Habitat For Humanity volunteers do not necessarily need to be the ones lifting the tools. That was the message the leadership board of the Madison County Habitat For Humanity tried to hammer into community members who met last week to learn about the process of bringing a HFH project to the Chittenango area.

"Don't count yourself out if you can't hit a nail without hitting your thumb," said HFH Secretary Judy Parker to interested community members of all ages and skill levels at the Sullivan Free Library.

Parkers said people are needed not only to build the house, but also do many other things, including volunteer services, which consists of correspondence thanking volunteers and providing food to the volunteers.

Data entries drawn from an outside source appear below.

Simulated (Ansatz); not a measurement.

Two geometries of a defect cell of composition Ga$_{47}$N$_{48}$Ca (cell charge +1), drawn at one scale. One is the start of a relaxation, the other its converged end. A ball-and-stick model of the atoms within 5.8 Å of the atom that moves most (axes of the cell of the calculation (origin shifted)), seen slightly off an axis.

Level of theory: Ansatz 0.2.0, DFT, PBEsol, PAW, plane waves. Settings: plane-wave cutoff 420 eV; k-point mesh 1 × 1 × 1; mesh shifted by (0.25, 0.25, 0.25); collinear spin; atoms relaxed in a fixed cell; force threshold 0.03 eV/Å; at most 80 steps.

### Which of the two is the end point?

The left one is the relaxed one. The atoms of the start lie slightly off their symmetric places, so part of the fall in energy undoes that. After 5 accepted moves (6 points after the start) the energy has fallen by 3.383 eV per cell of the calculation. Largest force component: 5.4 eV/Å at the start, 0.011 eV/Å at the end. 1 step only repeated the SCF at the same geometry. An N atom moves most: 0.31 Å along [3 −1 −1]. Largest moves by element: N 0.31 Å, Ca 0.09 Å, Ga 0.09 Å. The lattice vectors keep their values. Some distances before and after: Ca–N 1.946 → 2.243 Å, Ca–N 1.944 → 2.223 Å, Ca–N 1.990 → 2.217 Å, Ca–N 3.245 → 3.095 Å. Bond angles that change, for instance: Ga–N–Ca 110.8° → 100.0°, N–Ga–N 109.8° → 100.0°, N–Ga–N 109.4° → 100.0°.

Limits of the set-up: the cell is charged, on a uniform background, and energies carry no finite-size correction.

Along with volunteer services, all other service areas involved in bringing a project to the area were discussed, including building, but also family selection, fund-raising and accounting.

One of the first and most challenging steps is getting the land to build on and selecting a family to build for, two steps that go hand-in-hand, according to George Belton, building and site selection committee chairman.

"[The lot] needs to be convenient for the family that has been selected," he said. "What you build is predicated by the family."

The site needs to be in the same school district, close to where the family works and the right size for the family, like having the correct number of bedrooms, he said.

He said while the families selected are low-income, they are not poverty-stricken; they have to be able to pay a mortgage. Families selected for the project also are involved in the building process, contributing a required 500 hours worth of "sweat equity" to the project, according to Peter Cann, president of the Madison County HFH.

Along with site and family section, another initial step is advertising and fund-raising. To start the process, the community should draft a fund-raising letter that appeals to the community for donations and organizing fund-raising projects. To break ground, the project will require approximately $10,000 to $15,000, and, in the end, a $65,000 total out-of-pocket cost.